<1% Free Memory (Reset Programmatically?

I had a rouge “for loop” allocating >500 MB of device memory each time. The program crashed without being able to run cudaFree() and it seems the memory is locked up on the device. I am compiling with CUDA ART 2000 on CentOS with a Tesla C870 (soon migrating to a C1060). Obviously I can just reset the system, but my concern is when this become deployed, is it possible to free the GPU memory programatically prior to initializing the main computations to ensure the state of the device as well as the amount of memory available for computation?

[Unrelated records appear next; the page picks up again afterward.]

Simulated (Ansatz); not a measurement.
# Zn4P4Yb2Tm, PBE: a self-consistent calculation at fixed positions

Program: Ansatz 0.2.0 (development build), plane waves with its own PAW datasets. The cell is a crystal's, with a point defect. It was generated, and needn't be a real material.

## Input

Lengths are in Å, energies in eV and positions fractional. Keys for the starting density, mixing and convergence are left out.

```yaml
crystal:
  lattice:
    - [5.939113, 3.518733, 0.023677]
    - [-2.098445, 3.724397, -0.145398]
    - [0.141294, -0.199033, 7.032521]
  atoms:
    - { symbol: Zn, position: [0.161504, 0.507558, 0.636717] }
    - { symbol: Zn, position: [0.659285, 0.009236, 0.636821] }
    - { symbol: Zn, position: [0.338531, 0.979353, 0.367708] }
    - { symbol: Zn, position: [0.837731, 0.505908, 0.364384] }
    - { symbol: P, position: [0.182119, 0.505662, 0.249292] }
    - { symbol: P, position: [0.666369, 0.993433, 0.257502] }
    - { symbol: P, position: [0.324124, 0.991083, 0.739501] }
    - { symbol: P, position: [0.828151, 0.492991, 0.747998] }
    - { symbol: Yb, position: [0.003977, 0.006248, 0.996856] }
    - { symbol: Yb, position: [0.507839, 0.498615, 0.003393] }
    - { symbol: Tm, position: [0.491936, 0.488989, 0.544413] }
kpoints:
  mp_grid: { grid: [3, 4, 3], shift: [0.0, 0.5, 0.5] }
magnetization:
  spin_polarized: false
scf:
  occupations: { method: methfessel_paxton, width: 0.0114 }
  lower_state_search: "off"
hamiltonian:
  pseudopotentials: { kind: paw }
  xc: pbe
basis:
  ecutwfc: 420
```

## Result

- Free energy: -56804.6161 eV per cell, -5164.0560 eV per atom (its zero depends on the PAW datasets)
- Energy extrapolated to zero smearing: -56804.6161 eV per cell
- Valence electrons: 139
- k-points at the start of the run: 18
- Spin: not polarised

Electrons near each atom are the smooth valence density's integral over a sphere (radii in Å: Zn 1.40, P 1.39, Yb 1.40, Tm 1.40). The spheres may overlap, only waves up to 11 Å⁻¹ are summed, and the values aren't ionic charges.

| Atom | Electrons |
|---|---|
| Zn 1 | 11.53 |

Additionally, why does cudaGetDeviceProperties.totalGlobalMem report different value than cuMemGetInfo

Device: Tesla C870, 1350 MHz clock, 1536 MB memory.
^^^^ Free : 42 bytes (0 KB) (0 MB)
^^^^ Total: 2513032896 bytes (2454133 KB) (2396 MB)
^^^^ 0.000002% free, 99.999998% used

The driver is supposed to free device memory automatically after your program terminates, even if you don’t call cudaFree(). Are you sure the crashed program has terminated, and isn’t stuck in a zombie state? If memory is staying allocated after program termination, then that is definitely a driver bug.

ps and top show no “zombie” processes and I am the only user logged into the machine

Same happened to me and I had to restart the host and devices (I have an S1070).